The library offers a number of powerful routines for the standard feed forward network
type (see [Rumelhart 1986]).
Network creation and manipulation
There are routines available to create and
manipulate a network. A feed forward network can easily be created with a
library function, allowing any number of layers and any number of hidden units
per layer. A routine is also available to add hidden units to an existing
network. The function used in this context is for example, create_ff_net.
Network evaluation and performance estimation
The evaluation of a feed forward
network, for a given input is evaluated with one function call. The performance
of a network on a test set can be estimated per sample and for complete datasets.
The following measurements are supported: the mean squared error, the
maximum error, the minimum error, the gradient with respect to
the weights, the percentage of the samples correctly classified and a
Boolean that is true if all samples (or outputs) are correct, see the
network error stucture (ERROR_STRUCT).
A function used in this context is
for example grad_net_mse.
Network training
The standard backpropagation (see [Rumelhart 1986])
algorithm is implemented with low level functions. This gives the possibility to
make changes to the algorithm without rewriting the whole algorithm. The user
who just wants to use the vanilla backpropagation, can use the high level
routines. This set-up allows a maximum flexibility for experiments. The function
learn_mlnet for instance is used to train a maximum
likelihood network.
Network code generation
A network that is trained and is found to be
satisfactory can be converted to a
C source code equivalent. No loading of a network is needed for the use
of a network solution within an application. The library does not need to be
linked, a compact and fast solution is generated. To make a source file the
function make_source) can be used.
Besides the standard backpropagation different learning methods can be used to train
the network. A method is implemented which uses the conjugate gradient descent method
(learn_cgdes_ffnet), see [Press 1988], for learning
the network weights. The Levenberg-Marquardt method (learn_marquardt_ffnet) is a well-known method in numerical optimization
(see [Sydenham 1982]) just as the pseudo-Newton method
(pn_learn), both methods can be used for network training. For fixed weights in
the hidden layers, the network output unit, if chosen linear, can be determined by
using a pseudo inverse matrix method. This is a common method in regression analysis
and is called the Wiener weight solution in [Widrow 1985]. This pseudo matrix
inverse method is supported in the library (wien_output_ff).
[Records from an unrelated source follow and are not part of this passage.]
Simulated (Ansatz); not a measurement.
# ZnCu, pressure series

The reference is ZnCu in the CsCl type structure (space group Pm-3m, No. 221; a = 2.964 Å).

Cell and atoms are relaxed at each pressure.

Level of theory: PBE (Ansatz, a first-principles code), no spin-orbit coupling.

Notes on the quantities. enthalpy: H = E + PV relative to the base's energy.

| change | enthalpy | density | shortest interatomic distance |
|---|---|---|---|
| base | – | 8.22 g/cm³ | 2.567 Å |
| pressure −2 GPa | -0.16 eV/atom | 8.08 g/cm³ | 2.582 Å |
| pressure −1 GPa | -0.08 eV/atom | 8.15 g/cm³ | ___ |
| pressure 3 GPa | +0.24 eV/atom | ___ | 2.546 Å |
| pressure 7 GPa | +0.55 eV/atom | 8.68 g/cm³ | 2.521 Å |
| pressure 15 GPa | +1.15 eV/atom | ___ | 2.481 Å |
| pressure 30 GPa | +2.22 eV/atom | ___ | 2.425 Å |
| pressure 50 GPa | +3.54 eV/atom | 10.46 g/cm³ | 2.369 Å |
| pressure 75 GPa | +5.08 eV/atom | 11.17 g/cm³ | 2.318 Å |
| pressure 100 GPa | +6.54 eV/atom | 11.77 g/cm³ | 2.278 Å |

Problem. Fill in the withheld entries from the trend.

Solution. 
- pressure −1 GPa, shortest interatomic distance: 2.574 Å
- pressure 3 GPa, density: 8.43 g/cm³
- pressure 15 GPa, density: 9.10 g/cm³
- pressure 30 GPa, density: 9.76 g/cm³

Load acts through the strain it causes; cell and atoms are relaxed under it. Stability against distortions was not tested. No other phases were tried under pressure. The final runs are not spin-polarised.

The feedforward networks currently supported are:
Multilayer perceptron
This is the classical feed forward network which is
usually trained with backpropagation, but also can be trained using the
aforementioned algorithms.
Shared weights network
This network type was introduced by
leCun [le Cun 1989]
and uses a receptive fields approach. Instead of separate links from unit to
unit, units share links. For a detailed description of this network and its
applications, the reader is referred to de Ridder [de Ridder 1996].
Maximum likelihood network
This type of network is also known as the
radial basis function network and uses special updating and activation routines.
Both the shared weights network and the multilayer perceptron can handle the
learning algorithms implemented by the library, see the reference part for this. The
maximum likelihood network uses its own routines for training.